What is code coverage and how to measure it?

Post by **Dino** » Wed Jan 23, 2019 3:01 pm

Hi,

I was asked this, "What is code coverage and how to measure it?" I could not answer this but I did a search on it later and found this:

Code coverage is a measurement of how many lines/blocks/arcs of your code are executed while the automated tests are running.

Code coverage is collected by using a specialized tool to instrument the binaries to add tracing calls and run a full set of automated tests against the instrumented product. A good tool will give you not only the percentage of the code that is executed, but also will allow you to drill into the data and see exactly which lines of code were executed during a particular test.

Even after reading it I did not get it really. And do we use it in mainframes? I have not seen it used. Can someone please help?

Post by **Robert Sample** » Wed Jan 23, 2019 7:47 pm

A code path is how a program can be executed for a given set of data. Each IF statement, for example, generates two code paths -- one for when the IF is true, and one for when the IF is false. A nested IF statement therefore generates three code paths (one for first IF true and nested IF true, one for first IF true and nested IF false, and one for first IF false). Typical testing may only run through 20% of the code paths in the program due to poor selection of test data. (By the way, one of the WORST ways to get test data is to copy production data -- because production data has already been validated and hence is not likely to exercise any of the code paths that handle invalid data.) Code coverage is measuring how many code paths exist in the program, and how many of them are tested by the test data. Most programmers are really lousy at generating test data, by the way.

Code coverage can be measured by manual inspection (a slow, error-prone process) or by using an automated code coverage tool (which allows you to run the program and produces a report of how many code paths are exercised by the test data). There are tools available on the mainframe to do this (IIRC, STROBE from Compuware has a code coverage component to it).
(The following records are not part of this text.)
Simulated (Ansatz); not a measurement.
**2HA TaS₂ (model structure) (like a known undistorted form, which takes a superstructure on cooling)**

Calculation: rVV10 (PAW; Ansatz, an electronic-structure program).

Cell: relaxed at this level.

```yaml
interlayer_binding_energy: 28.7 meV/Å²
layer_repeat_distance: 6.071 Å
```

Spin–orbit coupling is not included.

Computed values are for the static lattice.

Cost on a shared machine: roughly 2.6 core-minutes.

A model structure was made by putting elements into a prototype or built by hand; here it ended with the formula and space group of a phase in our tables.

Post by **prino** » Thu Jan 24, 2019 3:23 pm

I'm still using the the old PL/I Optimizing compiler, which allows compilation with the "COUNT,FLOW" options. In the end this produces a report of the number of times every statement is executed, which is also somewhat useful if you want to optimize code.

Strobe uses, as far as I remember, a statistical analysis, it does not require any compiler options.

Post by **Robert Sample** » Thu Jan 24, 2019 6:22 pm

Strobe uses, as far as I remember, a statistical analysis, it does not require any compiler options.

It's been a number of years since I used Strobe, but as I recall it requires the program be recompiled to insert hooks into the object module that allow recording of the execution counts for each paragraph / statement. There is a run-time cost, of course, so this wouldn't be done to programs moving into production.

Post by **Dino** » Tue Jan 29, 2019 10:12 am

Robert Sample wrote: ↑Wed Jan 23, 2019 7:47 pmA code path is how a program can be executed for a given set of data. Each IF statement, for example, generates two code paths -- one for when the IF is true, and one for when the IF is false. A nested IF statement therefore generates three code paths (one for first IF true and nested IF true, one for first IF true and nested IF false, and one for first IF false). Typical testing may only run through 20% of the code paths in the program due to poor selection of test data. (By the way, one of the WORST ways to get test data is to copy production data -- because production data has already been validated and hence is not likely to exercise any of the code paths that handle invalid data.) Code coverage is measuring how many code paths exist in the program, and how many of them are tested by the test data. Most programmers are really lousy at generating test data, by the way.

Code coverage can be measured by manual inspection (a slow, error-prone process) or by using an automated code coverage tool (which allows you to run the program and produces a report of how many code paths are exercised by the test data). There are tools available on the mainframe to do this (IIRC, STROBE from Compuware has a code coverage component to it).

Thank you Robert.

I understand your reply but what is the use of such an analysis? I mean if there is 10% code, say, gets very seldom executed, will that really make a difference in a production environment? Tools like STROBE are very expensive I heard. So will this be a good investment for such an objective?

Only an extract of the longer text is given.